A resident of Lakewood Township, NJ by the name of Mendel Rosenfeld feels the need for speed and he knows he's not alone. He has started a petition to Gov. Murphy on Change.org asking that the speed limit on our Garden State Parkway be raised to 75 mph. A brief explanation offers the following reason:

By changing the speed limit on the Garden State Parkway and other NJ highways people will agree to travel further for a job which will lower unemployment rates.

As hundreds sign it they're adding more reasons of their own.

"We're speeding either way so you might as well make it legal."

"The faster you go the less accidents happen."

"I feel it will ease the traffic flow."

"Roads are wide and safe and it can easy [sic] take another 10 mph. Pure logic."

Let me take those in order.

Just because people are already doing something doesn't necessarily mean it should be made legal. People are already driving through stop signs, already walking into traffic without looking, etc..

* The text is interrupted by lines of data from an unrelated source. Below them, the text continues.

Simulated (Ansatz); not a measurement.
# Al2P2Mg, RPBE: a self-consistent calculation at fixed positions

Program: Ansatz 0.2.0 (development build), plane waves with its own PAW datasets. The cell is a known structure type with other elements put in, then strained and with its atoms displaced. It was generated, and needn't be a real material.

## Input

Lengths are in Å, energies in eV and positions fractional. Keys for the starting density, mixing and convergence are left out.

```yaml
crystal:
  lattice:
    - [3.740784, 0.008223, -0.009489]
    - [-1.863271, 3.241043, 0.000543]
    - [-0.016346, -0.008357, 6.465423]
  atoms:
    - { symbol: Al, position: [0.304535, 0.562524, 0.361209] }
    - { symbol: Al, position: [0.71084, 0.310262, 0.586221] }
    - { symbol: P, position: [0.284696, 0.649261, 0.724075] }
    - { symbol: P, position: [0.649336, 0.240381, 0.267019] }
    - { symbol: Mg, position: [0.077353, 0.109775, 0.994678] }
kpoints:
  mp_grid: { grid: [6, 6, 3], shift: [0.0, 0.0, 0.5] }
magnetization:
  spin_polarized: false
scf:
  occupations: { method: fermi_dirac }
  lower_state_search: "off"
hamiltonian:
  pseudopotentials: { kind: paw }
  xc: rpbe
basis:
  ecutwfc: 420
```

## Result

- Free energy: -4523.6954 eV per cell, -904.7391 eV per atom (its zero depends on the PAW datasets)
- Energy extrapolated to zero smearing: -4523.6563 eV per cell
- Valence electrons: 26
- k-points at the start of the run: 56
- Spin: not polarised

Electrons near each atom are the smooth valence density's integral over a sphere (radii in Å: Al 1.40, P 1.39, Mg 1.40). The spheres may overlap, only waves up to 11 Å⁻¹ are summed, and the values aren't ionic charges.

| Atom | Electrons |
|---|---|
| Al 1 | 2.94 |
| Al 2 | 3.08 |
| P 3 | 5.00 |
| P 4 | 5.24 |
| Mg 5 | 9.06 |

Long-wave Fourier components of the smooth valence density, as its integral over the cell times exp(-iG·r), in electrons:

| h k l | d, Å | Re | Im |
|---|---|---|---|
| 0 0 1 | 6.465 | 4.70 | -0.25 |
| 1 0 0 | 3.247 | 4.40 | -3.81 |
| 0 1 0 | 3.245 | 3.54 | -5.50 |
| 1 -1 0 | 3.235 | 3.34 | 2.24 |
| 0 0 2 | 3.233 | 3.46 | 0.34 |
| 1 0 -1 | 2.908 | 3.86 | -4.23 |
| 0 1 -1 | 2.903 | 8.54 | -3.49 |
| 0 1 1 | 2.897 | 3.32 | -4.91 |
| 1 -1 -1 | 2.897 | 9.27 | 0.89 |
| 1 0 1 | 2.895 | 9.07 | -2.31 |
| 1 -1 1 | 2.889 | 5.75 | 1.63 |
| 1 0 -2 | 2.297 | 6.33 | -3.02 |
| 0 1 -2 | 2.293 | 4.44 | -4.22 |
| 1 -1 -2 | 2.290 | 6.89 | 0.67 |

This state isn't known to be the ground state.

Yes, there can be some truth to the idea that the faster you go the fewer accidents happen. That's because it can bring about less disparity in the range of speeds on the highway and less lane changing trying to get around slower drivers. I think it could no doubt ease the traffic flow, except when there is a fatal accident. Fatal accidents take far longer to reopen a road because of the more intense investigation, and the faster speed at which one crashes the more likely the crash is to be fatal.

The roads are wide and safe is a matter of location. There are stretches of the GSP where this is certainly true and others where it is less so. One example, the lanes between exit 135 and the Turnpike entrance are much more narrow than in other spots.

I'm one of the few people who feels raising the speed limit is not a sound idea. Traffic deaths have already increased in New Jersey in recent years. While I won't blame that on speeding, the point is any crash caused by whatever reason is more likely to become fatal the faster you go. People argued when we went to 65 from 55 that people were already doing 65 and therefore wouldn't go higher and the speed limits wouldn't be abused. If that were true, then why are we now making the argument everyone is going 75 and if the speed limit were raised to 75 people won't go higher and the speed limits won't be abused?